Homecoming
- lisa Stathoplos

- Dec 31
- 3 min read
Updated: Feb 16

“…and then you’re gone, and then you’re gone, and then you’re gone…” (Violet Weston, August: Osage County by Tracy Letts)
Someone I love is gone. So many I love are now gone.
I venture to find her. I know where to go — I’ve made this journey hundreds of times sporting a younger face, more nimble feet. The day is bright, cold. There’s no one else about. Or so it seems. I park my ancient truck, gussied up in Grunden’s catchphrases, along the familiar seawall. Get out, get up, walk it. I know every crack — the oldest crevasses anyway. Childhood place. Coming of Age place. Much loved place.
I climb down stepping more gingerly than I hoped. Sense memory guides me but knees lack trust once a given. I trek onward slowly, outward bound. I don’t want to miss any sign that might appear along the way. A lobster trap, ruined, in a muddle on a group of rounded granite boulders wearing extravagant seaweed locks. Huge hen clamshells, cracked open, reveal their oozy dead. A child’s blue plastic beach shovel, worn to shredded by relentless surf.
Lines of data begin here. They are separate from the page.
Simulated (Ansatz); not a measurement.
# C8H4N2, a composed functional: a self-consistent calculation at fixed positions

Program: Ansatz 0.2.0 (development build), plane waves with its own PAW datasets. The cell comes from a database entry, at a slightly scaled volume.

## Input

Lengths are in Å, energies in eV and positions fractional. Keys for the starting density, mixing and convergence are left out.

Suddenly, I’m not alone. A man, with a camera — Nikon? — skulks toward the snarled and twisted wire trap, poised to shoot. He jars me out of my sweet solitude, but, I press on. How many times have I made this passage? Sometimes, swiftly and laughing, others, with more care, overturning small rocks along the way, snatching green crabs from their damp lairs then dumping them into my teeming bucket as it swings from my gangly arm.
My Everest awaits. Tall, black, and barren and, at tide’s ebb, exposed in the chilly sun as it has been every six hours or so for, how long? Joyous anticipation builds at my final approach. I cross the divide, metamorphic rock cleft in two by ancient forces. I scale the last three magnificent algae strewn steps to the pinnacle of Starfish Rock. Our Starfish Rock. “Starfish” to those who, here, came, wildly, of age.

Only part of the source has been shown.